Thursday, December 8, 2011

I lied

I know I said my next post would be about HOW to do ambiant occlusion... but I wanted to put something up from what i've been working on. Here are some movies... do enjoy. they are from a class project we've been doing in 3D Animation Studio:

Wednesday, November 23, 2011

Ambient Occlusion

What is it? How does it work? Why am I asking you?

At this time last week I had heard of AO (Ambient Occlusion) but I had never used it... nor did I know how to apply it to my renders in Maya. I didn't think anything of it, and honestly, because I did not know what it was, I did not think I needed it for my renders. I was wrong. AO adds dimension to a render, and makes something simple look amazing with a few clicks. I was working on a class project with a friend (Bewsii, I'll add a link to his work once I find one), and I was showing him my renders and he said "Hmm, looks good but it also looks flat, why not add an AO render to the mix?" Neither of us had any clue how to do that in Maya (He models objects over animating, and as such uses 3DS Max for his work). I hopped online and looked for a tutorial, I found a couple painful and annoying tutorials, of which I pieced together a working method to add AO to any Maya scene.  I will share my method in my next post, this is really just an overview, also, I'm long winded, so I figure I'll do all the talky stuff here and for those of you tl;dr folks out there, you can just skip ahead.
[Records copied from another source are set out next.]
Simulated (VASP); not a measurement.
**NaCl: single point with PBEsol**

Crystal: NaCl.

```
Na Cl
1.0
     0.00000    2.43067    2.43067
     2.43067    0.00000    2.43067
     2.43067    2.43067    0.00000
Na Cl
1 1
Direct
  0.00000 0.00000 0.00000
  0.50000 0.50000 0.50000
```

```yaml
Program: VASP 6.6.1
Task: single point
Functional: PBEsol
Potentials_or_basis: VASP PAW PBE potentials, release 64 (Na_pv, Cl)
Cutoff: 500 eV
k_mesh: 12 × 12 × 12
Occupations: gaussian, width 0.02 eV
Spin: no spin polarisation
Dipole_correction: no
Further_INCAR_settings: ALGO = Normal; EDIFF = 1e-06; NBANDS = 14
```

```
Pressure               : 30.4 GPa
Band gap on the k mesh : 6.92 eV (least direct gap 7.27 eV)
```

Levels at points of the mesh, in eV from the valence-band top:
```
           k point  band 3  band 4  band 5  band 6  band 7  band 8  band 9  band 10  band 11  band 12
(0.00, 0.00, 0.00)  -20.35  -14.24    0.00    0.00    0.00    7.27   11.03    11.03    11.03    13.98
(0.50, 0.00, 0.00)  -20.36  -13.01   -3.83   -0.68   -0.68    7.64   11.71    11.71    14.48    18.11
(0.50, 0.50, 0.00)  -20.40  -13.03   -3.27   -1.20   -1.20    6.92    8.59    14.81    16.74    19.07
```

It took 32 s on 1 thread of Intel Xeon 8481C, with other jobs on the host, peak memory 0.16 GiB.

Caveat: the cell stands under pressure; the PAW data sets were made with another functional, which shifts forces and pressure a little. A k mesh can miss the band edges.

So what is AO, and what does it do? It is the process of gathering information among a scene to add shading in places where objects meet, such as creases corners, indentation and such. Yeah, I don't make with the explaining things properly... So please allow me to show you. Here is a scene in Maya, everything in it is just shiny Blinn material with color, and one area light. I left the shadows off for this image:
Shiny :D (but not so pretty)

So I used my method for AO and rendered it and got this:
Pasty... this is a really good way of showing what AO is... So, adding them together is simply a matter of taking both images into a program with layers and adding the 'multiply' function to the AO layer while it is above the diffuse layer. I'll show how to do that in my tutorial, but here is the final result:

The file got squished in the render, I'll fix that before I make the tutorial. if we compare the two images side by side we get:


it looks so much better with a few simple adjustments... You can even do it to animation!



As you can see AO adds depth to the room. It takes a while to render, but in the end it is well worth it.